Why should Bethesda, the current owner of the Fallout franchise, give Obsidian Entertainment, developers of Fallout 2 and Fallout: New Vegas, six million dollars?
The answer’s pretty simple: I want them to make a new Fallout game.
“But Mathias,” you exclaim because you’re pretty sure that’s the stupidest thing you’ve ever heard, “You can’t produce an open-world 3D game worthy of Fallout with that small of a budget! Skyrim’s budget was 85 million dollars!”

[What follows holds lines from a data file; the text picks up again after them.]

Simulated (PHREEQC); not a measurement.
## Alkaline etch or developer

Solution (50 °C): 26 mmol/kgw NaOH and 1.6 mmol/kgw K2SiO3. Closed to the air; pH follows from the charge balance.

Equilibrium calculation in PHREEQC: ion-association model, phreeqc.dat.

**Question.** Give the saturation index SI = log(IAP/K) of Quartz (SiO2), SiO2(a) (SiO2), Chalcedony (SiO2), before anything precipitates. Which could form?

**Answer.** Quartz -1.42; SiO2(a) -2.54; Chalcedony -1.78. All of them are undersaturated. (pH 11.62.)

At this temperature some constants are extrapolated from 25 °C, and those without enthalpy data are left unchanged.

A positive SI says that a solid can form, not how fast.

That’s absolutely true. But Skyrim was a Triple-A game with a budget to match, designed to push the limits of an open-world game on the hardware of PCs and consoles. That’s not what I’m asking for in this article, nor is it what Obsidian is best at creating. While I’m looking forward to playing Bethesda’s Fallout 4, Obsidian’s Fallout: New Vegas proves that there’s room for success outside of the main, numbered Fallout titles.
So let’s take a look at the first in a four-part series to help answer this question: Why should Bethesda spend this kind of money for another Obsidian-made Fallout?
1. Six Million Dollars
It’s a fair question to ask why I’d pick that specific number. Wasteland 2’s budget was approximately $3 million, a game of a similar scope and genre to the first Fallout game. Project Eternity, Obsidian’s current Unity Engine RPG, is budgeted at $4.3 million, is roughly identical to the budget for the original Fallout (when adjusted for inflation). So why six million?
Bethesda is known for its lush production values and immense worlds. I believe they wouldn’t put their name on a product that didn’t represent the scope of play that Bethesda is renowned for. If Project Eternity can promise a truly expansive game with a budget of $4.3 million, then it stands to reason that Bethesda would want Obsidian to push themselves that much further, especially with the foundation their work on Eternity has given them.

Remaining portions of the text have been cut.